Popped into my head as soon as I sent that note

The existing codebase needs to be maintained, while building the new one. There are architectural patterns to help with the step-by-step migration. You could have also found someone to help maintain it, while you work on the new version.

I just hardcoded a link to your relay view into Alexandria, yesterday, and I'm totally gritting my teeth at needing to rely on you to maintain that view. That shouldn't be making me so nervous. I can't work with tools that don't get repaired, when they are broken.

So, I can add "Build relay view" to my ever-growing list of Nostr functionality that I am building in order to build.

d3vils advocate:

you sound just like my unicredit banking app 😂

Devil's advocate:

A 2 year-old code base is a brand-spanking new code base.

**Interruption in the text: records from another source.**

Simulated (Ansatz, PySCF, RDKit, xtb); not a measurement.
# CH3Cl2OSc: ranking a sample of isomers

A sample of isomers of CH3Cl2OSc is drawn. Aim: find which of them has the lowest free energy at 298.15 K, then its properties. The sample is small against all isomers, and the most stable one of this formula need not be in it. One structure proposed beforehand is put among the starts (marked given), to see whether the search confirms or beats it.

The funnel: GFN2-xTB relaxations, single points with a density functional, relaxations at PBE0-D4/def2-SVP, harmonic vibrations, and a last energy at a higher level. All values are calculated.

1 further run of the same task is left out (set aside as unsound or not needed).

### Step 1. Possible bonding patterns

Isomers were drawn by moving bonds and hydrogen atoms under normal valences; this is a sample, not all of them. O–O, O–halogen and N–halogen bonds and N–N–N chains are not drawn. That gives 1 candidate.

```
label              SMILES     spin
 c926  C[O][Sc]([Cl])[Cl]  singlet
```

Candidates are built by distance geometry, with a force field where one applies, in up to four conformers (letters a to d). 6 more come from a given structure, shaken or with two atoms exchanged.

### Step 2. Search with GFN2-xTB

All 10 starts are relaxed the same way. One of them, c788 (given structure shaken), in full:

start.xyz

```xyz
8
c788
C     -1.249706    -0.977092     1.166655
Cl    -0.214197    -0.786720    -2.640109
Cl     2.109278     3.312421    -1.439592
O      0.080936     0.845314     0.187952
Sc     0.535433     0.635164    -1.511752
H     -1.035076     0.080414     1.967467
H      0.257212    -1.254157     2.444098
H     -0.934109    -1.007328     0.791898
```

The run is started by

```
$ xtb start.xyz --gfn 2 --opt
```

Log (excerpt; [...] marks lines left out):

sorry, I got lost at spanking 🤪

*groan*

At any rate, they are free to build whatever they like, or to build nothing.

I simply made a note of what sort of effort I expect from them, going forward, and what sort of effort I do not expect from them.

Also, I have no idea why I should care about someone's experiment. As if people willing to fiddle with code bases are some sort of rare breed. As if you have to pay people to play.

You pay people to *work*.

How many full time developers are you paying? Or is this some sort of an elaborate joke I'm not getting?

If you think the only users who matter are the ones running the grant fund, then you've come to the wrong protocol.

What are the real motivations for writing code?

Expression: I write code for myself. The code is public just because I like Open Source, not because I care about users.

Ego: I like being the (benevolent) dictator. Users are here to admire my project, my code and they should be thankful for my brilliance.

People pleasing: I write code, fix bugs, add features, because I like the idea that my software makes someone’s life better. If that’s not happening, I burn out.

Money: I write code because it makes economic sense. I can feed my family. It does not matter if the money comes from sales, donations, employment, or grants.

So tell me, for which one of those motivations does working under pressure, or getting shamed for dropping a project, actually work?

And the beauty of Open Source: anyone can pick up a great or even a not-so-great project and work on it.

You're just reminding me of why almost all OpenSource is useless trash.

i write come for myself and for other people and also the reverse of the dictator one, to shame other devs who are shit and get kudos anyway (#ragecoding)

And it won't get better with all "code vibers"

Many devs have never been exposed to the whole application lifecycle.

It's easy(er) to just abandon all your users/customers instead of dealing with the all that bs which comes with actual development. Like bugs, improvement rquests, tech support, documentation, feedback gathering, business analysis, marketing, leads and prospects.

not to mention accounting and legal.

You don't get the goal.

The goal is that everyone uses completely different apps, that all do the same exact thing, so that it isn't possible for a human to support or maintain anything, and we all are slaves to the AI, and nothing ever matures, advances, or works smoothly.

Then all apps are bad apps and nobody can complain.

ok, who's goal?

:confusedgirl_sm:

I'll try again.

oooukeeey, who's goal?

That is the important question. I don't know the answer.

I just see that the response to "Can you fix that weird thing your app does? It's currently completely unusable." used to be "learn to code and send me a PR" and now it's usually "go vibe-code your own app".

that's superweird. Also it seems more like a fashion stuff to me. This Q it's about vibes, the next one, who knows

Yeah, I compare it to the German idiom "chasing the pig through the village". There's always another pig, after that one.

if there's one place in the dev world that is going to start showing signs of AI feedback errors it's nostr clients

feedback errors on top of endless noob dev spaghetti

😂

A Babel tower of code, fallen down to gibberish.

Customer: I have a problem X

Tech support: ok, we're here to help. what's seems to be a problem.

Customer: can we switch to gibberlink pls?

Gibberlinkstr

A synergistic combination of bitcoin, nostr, and V4V (AKA, the "gift economy") will ultimately, eventually fix this.

The trick is for devs of good will to hold out long enough for this beautiful snowball to pick up sufficient mass and momentum to self-regeneratively roll downhill...

Until then, only the truly visionary devs and angel grantors will keep pushing their icy project snowballs up the hillside while the peak and endless downslope aren't yet quite visible...

Hang in there, devs... Or, to put it in Biblical terms:

"And let us not lose heart in doing good, for in due time we will reap if we do not grow weary."

- Galatians 6:9

Money is cool and all, definitely want it, but many people do that. Having the courage and perseverance to build something that has the ability to impact the world. Few get to do that. Tell me what's likely to be more fulfilling. Keep the vision, stay the course, don't let the money (someday) change that :)

Yeah, the software pump-n-dumps are where the easy money is, on here, but I've always been the marrying kind.